Latest update February 4th, 2026 12:35 AM
Feb 04, 2026 Features / Columnists, Peeping Tom
(Kaieteur News) – Politics in Guyana is becoming a romantic comedy. It is increasingly looking like a sideshow in which everyone behaves badly, nobody learns anything, and the audience keeps rooting for the person who looks most persecuted.
Take the PPPC’s ongoing vendetta against AZMO. It has all the hallmarks of a classic mistake. The idea, presumably, was simple: hound the man until he shrinks, discredit him until he fades, and reduce his public standing to something resembling an expired library card. Instead, the result has been the political equivalent of trying to diet by staring angrily at cake. The harder you stare, the more you are tempted to take a piece of the cake.
The problem is that Guyanese people, for all our many quirks, share one deeply ingrained moral instinct. We do not like to see advantage taken of others. We don’t like a bully. We really don’t like a coordinated pile-on. And we absolutely hate seeing a man kicked when he’s already flat on his back, wondering what on earth just happened and whether the referee is legally blind.
With AZMO, what the public is witnessing does not feel like normal political rivalry. It feels systematic. Orchestrated. Almost rehearsed. Like a badly directed play in which the villain keeps re-entering the stage to boo the hero, only to discover the audience is now applauding louder out of spite.
The PPPC seems baffled by this. Each new act of nastiness is delivered with the confidence of someone convinced that the next punch will finally do the trick. Instead, it has the opposite effect. AZMO grows larger in the public imagination—more sympathetic, more relatable, more likeable—while the government’s image shrinks into something peevish and mean-spirited.
Consider the Budget speech. There was no earthly reason—no constitutional emergency, no cosmic alignment of the planets—why Parliament could not have been summoned earlier. And yet it wasn’t. The public, never shy of suspicion, connected the dots with the enthusiasm of a conspiracy theorist. The conclusion was obvious to many: Parliament would not be called into another sitting until AZMO was extradited.
Because to call a sitting would mean electing a Leader of the Opposition and this would mean electing AZMO. The PPPC was determined not to give him that moment of glory. This is what the public perceives and true or not, the perception stuck. And in politics, perception is reality’s louder, more obnoxious cousin.
The pussyfooting when it came to the constitutional duty to elect a Leader of the Opposition was so elaborate it could have qualified as a new Olympic sport. Only when the international community cleared its throat—politely, but with meaning—did the process suddenly find its legs.
Guyanese people noticed. They always do. We may forget the exact details, but we never forget the feeling that something wasn’t right.
Add to this the increasingly obvious weaponisation of state agencies. When bodies like the GRA begin to look less like neutral institutions and more like props in a political vendetta, the public’s sympathy meter starts spinning wildly. Nothing makes a man more popular than the impression that the full weight of the state is being leaned on him for reasons that feel political rather than principled.

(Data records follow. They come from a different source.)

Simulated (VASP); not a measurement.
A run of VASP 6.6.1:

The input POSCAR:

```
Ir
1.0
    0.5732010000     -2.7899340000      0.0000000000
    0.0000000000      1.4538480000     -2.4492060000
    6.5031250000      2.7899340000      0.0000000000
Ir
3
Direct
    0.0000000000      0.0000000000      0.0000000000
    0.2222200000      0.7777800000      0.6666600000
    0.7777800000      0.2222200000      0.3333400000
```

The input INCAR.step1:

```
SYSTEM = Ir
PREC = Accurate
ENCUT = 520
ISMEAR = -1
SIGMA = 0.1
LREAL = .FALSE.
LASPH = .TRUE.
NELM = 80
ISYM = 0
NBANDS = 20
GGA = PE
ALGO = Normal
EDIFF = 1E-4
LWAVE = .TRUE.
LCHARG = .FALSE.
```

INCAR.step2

The PPPC appears not to understand a basic rule of human psychology: persecution creates martyrs, not villains. Every new act against AZMO is interpreted not as proof of his unworthiness, but as evidence that he must be important enough to fear. And fear, when visible, is terribly unflattering.
So here we are, watching a government inadvertently manufacture its own antagonist. The more they hound AZMO, the greater he becomes in the public eye. The more they push, the more he is vilified, the larger he looms. It’s a masterclass in political self-sabotage by the PPPC. The more it hounds AZMO, the more people dislike the PPPC.
If the goal was to diminish AZMO, the strategy has failed spectacularly. What it has done instead is turn him into a symbol—of victimisation, of resistance, of unfairness. And symbols, once created, are notoriously difficult to get rid of. Just ask anyone who ever tried to argue with a Guyanese crowd that a bully was only “doing his job.”
In the end, the PPPC may discover too late that you cannot bully someone into political irrelevance. All you can do is convince the public that you are afraid of him. And fear, like neurosis, has a way of announcing itself loudly—usually right before the ridicule starts.
(The views expressed in this article are those of the author and do not necessarily reflect the opinions of this newspaper.)